I’m in one of the world’s volcanic hotspots, northeast Iceland, near the Krafla volcano.
A short distance away I can see the rim of the volcano’s crater lake, while to the south steam vents and mud pools bubble away.
Krafla has erupted around 30 times in the last 1,000 years, and most recently in the mid-1980s.
Bjorn Guðmundsson leads me to a grassy hillside. He is running a team of international scientists who plan to drill into Krafla’s magma.
“We’re standing on the spot where we are going to drill,” he says.
The Krafla Magma Testbed (KMT) intends to advance the understanding of how magma, or molten rock, behaves underground.
That knowledge could help scientists forecast the risk of eruptions and push geothermal energy to new frontiers, by tapping into an extremely hot and potentially limitless source of volcano power.
Starting in 2027 the KMT team will begin drilling the first of two boreholes to create a unique underground magma observatory, around 2.1km (1.3 miles) under the ground.
“It’s like our moonshot. It’s going to transform a lot of things,” says Yan Lavallée, a professor of magmatic petrology and volcanology at the Ludwigs-Maximillian University in Munich, and who heads KMT’s science committee.
Volcanic activity is usually monitored by tools like seismometers. But unlike lava on the surface, we don’t know very much about the magma below ground, explains Prof Lavallée.
“We’d like to instrument the magma so we can really listen to the pulse of the earth,” he adds.

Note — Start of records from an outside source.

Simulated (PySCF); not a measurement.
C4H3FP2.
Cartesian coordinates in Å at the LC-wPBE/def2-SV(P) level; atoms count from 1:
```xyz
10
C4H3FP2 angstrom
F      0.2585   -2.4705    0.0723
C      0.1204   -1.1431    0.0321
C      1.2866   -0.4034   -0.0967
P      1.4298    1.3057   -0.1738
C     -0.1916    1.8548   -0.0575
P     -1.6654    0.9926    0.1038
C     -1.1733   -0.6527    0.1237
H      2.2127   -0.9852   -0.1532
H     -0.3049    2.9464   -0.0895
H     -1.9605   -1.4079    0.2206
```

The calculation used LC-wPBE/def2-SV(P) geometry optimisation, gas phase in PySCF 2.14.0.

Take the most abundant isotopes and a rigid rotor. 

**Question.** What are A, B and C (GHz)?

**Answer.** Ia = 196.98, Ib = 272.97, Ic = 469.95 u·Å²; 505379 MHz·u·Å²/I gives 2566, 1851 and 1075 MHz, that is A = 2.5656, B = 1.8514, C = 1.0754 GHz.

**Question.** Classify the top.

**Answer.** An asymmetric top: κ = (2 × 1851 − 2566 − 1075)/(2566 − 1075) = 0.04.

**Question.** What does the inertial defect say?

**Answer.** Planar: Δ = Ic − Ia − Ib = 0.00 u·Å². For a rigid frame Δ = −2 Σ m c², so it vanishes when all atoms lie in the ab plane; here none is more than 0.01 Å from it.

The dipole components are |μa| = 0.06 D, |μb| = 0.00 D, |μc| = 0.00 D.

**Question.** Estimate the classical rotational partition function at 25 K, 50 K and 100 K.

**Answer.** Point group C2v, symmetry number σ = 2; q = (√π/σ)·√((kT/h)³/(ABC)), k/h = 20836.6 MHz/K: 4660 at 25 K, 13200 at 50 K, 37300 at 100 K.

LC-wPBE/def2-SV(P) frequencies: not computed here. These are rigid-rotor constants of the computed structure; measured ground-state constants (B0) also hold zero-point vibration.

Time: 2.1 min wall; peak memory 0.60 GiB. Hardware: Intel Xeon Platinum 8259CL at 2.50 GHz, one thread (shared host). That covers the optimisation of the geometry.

Pressure and temperature sensors will be placed into the molten rock. “These are the two key parameters we need to probe, to be able to tell ahead of time what’s happening to the magma,” he says.
Around the world an estimated 800 million people live within 100km of hazardous active volcanoes. The researchers hope their work can help save lives and money.
Iceland has 33 active volcano systems, and sits on the rift where the Eurasian and North American tectonic plates pull apart.
Most recently, a wave of eight eruptions in the Reykanes peninsula has damaged infrastructure and upended lives in the community of Grindavik.
Mr Guðmundsson also points to Eyjafjallajökull, which caused havoc in 2010 when an ash cloud caused over 100,000 flight cancellations, costing £3bn ($3.95bn).
“If we’d been better able to predict that eruption, it could have saved a lot of money,” he says.